Park said he, Leadership Wichita Falls, and the athletes love to help out with the race every year. The athletic teams have been doing this for four years, and, according to men’s soccer coach, Doug Elder, have loved it ever since. The athletes out at the stop were both of the school’s soccer teams in the morning, and the softball and cheer teams in the afternoon.
Elder said, “We look forward to it every year, and the race never disappoints,” Elder said. “We get out here at 8:30 a.m., cut up all of the fruit and pickles, make the Gatorade drinks, and help set up our tents.”
Elder said this year was pretty smooth compared to previous years, and the weather certainly didn’t hurt.

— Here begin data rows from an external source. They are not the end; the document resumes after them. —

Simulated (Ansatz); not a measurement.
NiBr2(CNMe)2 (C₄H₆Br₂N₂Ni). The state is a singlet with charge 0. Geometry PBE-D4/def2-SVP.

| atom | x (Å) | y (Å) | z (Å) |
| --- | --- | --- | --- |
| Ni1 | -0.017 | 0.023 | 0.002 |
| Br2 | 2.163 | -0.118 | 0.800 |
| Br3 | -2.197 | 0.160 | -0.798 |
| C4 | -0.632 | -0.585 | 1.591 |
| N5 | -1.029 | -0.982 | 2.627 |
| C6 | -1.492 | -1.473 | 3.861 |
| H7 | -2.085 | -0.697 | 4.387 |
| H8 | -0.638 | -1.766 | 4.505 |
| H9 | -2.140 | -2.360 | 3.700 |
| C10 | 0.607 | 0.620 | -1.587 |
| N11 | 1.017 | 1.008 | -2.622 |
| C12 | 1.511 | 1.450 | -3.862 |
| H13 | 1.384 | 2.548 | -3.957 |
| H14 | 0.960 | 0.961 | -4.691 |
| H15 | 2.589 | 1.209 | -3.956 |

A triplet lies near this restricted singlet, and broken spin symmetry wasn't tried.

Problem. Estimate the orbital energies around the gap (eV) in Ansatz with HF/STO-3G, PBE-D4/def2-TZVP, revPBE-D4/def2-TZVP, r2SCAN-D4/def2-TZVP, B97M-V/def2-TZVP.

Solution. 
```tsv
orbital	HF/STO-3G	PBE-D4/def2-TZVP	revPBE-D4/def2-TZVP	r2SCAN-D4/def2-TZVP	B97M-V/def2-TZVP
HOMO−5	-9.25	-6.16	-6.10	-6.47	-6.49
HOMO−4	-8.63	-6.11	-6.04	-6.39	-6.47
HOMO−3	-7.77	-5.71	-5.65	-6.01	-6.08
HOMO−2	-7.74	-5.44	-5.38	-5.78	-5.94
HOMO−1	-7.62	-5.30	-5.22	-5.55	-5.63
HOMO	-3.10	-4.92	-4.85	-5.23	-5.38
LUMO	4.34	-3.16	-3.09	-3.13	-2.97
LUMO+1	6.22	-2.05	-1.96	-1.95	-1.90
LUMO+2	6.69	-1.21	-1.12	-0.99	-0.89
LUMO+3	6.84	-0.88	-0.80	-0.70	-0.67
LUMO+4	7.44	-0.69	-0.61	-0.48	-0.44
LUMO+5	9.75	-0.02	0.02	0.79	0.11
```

Elder said, “Generally around 11 a.m., we start to see 100 degree temperatures, but today we’re only looking at 85. It’s really nice.”
Park also mentioned the weather, saying it was definitely not Hotter ’N Hell.
“I heard all week that it was going to be nice, and it certainly has been. I don’t think there has been a cooler Hotter ‘N Hell than this one,” Park said.
The student athletes who worked the stop said they admired the racers work ethic, and since they experience the physical and mental workload that sports puts on their bodies, they felt moved to come out and help.
Jordan Speed, marketing junior and men’s soccer player said, “I love seeing all of these racers push themselves. I feel like I needed to come out here and help these people who are racing from the community of Wichita Falls since they come out and support us every week during our season.”
Alex Gerondale, finance freshman, also said she liked helping out the racers.
Gerondale said, “I love being able to help out bikers and help the community. It’s great to see how hard they work.”
Gerondale said she can’t wait to come back and help next year.
One thing student athletes, such as mathematics freshman Emily Fisher, liked was seeing all of the interesting bikes and bike gear.
Fisher said, “It’s really awesome. I think it looks cool, and it gives character to the people who are out racing today.”
While the stop did go well, there was one problem that a lot of students, such as Fisher, talked about. The tents were too far away from the street.
Fisher said, “I wish they would bring the tables closer to the street so it would be easier for the bikers to get the food and water. I’m sure they don’t care much for getting off of the trail, and having their momentum stalled.”
Elder said he understands the issue, but he said the reason for moving it so far back is because the field was uneven in front of it so the tents would fall.
“It is kind of rough over here. It’s a danger too because someone could sprain their ankle while walking to the tents. Hopefully we can either get a different location next year, or even out the field a little bit,” Elder said.
Despite the field issue, the stop was a success, and the athletes said they can’t wait to come out and support the racers again next year. An important name when it came to the rest stops was Dail Neely, director of student conduct, who helps coordinate all of the rest stops. He said he’s been doing it for several years now, but this year has been the easiest.
“There hasn’t really been any problems this year. We hadn’t had any issues setting things up, and there hasn’t been any injuries as of yet so we’re all good,” Neely said.
Neely said they told him the only way to leave this job is to move away or die so he will likely be in charge for a while. He said he hopes the weather will be as good as this year for several more years.